Conflicts of Interest Observed by SEC in 2020 Risk Alert
The U.S. Securities and Exchange Commission (SEC) recently released a Risk Alert highlighting compliance issues that they identified during examinations of investment advisers managing private equity funds and hedge funds. Private fund advisers generally oversee investments from institutional investors such as pensions, charities, and high-net worth families and individuals. The SEC Risk Alert is intended to provide additional guidance to these advisers in analyzing conflicts of interest.
Here’s a brief overview of the critical conflicts of interest uncovered by the SEC and suggested remedial actions identified in the Risk Alert.
Allocation of Investments
One of the most prominent conflicts of interest highlighted by the SEC in their Risk Alert involved the allocation of investment opportunities among different clients. It was found that some advisors had preferentially allocated investments to new or higher fee-paying clients, or to accounts they controlled, often without adequately disclosing these practices. This led to other investors missing investment opportunities unfairly. Moreover, the SEC noted differences in pricing and allocation amounts where certain clients were either charged more or received less than their share. These conflicts of interest should be remedied by either disclosure of shareholder class delineation, or avoiding such conflict altogether by allocating investment opportunities in accordance with investor profiles.
Conflicts in Client Investments
The SEC identified issues where advisers caused multiple clients to invest in different levels of a company’s capital structure. This setup can create significant conflicts, especially if one investment negatively impacts the other. The lack of disclosure about these arrangements left many investors unaware of the risks involved.

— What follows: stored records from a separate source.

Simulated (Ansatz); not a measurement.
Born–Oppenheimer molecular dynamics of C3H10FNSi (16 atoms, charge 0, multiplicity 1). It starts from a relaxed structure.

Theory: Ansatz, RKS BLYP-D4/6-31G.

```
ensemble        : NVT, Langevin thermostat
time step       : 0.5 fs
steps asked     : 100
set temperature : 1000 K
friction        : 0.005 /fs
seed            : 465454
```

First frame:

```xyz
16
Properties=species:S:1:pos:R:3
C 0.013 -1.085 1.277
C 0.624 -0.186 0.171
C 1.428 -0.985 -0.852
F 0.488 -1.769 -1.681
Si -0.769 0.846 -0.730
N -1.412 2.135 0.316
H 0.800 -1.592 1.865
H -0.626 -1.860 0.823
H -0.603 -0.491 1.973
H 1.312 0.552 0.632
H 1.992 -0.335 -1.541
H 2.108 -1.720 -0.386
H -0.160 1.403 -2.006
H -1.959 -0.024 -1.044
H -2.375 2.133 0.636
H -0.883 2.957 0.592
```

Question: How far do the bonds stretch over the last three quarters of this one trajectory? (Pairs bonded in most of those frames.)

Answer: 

Financial Relationships and Preferential Liquidity Rights
Another area of concern identified by the SEC the undisclosed financial relationships between advisers and select investors, particularly those who provided initial capital or other financial support. These relationships often led to preferential treatment of those investors. For example, investors received better liquidity terms or earlier redemption rights, which were not disclosed to other investors. Such side agreements can create an uneven playing field, particularly in markets where preferential treatment can impact returns.
Conflicts in Service Providers and Fund Restructurings
The SEC noted that some advisers engaged in conflicted transactions involving service providers, especially where these providers were affiliated with the adviser or its principals. These conflicts were often either not properly disclosed or not disclosed altogether. Similarly, the SEC noted that during fund restructurings, advisers occasionally failed to disclose critical information, such as the true value of fund interests or the conditions attached to certain transactions. This lack of transparency could have misled investors into decisions that go against their best interests.
Cross-Transactions and Co-Investments
Finally, cross-transactions also presented significant conflicts. Advisers were found to set prices that disadvantaged either the buyer or seller without providing proper disclosure. Additionally, conflicts related to co-investments where certain investors were given opportunities to invest alongside flagship funds were often not fully explained, leaving other investors in the dark about how these opportunities were allocated.
The SEC's Risk Alert serves as an important reminder for private fund advisers to carefully review and enhance their conflict of interest disclosures. Adequate transparency is not just a regulatory requirement; it is a necessary component to maintaining investor trust and ensuring fair treatment across your investor base.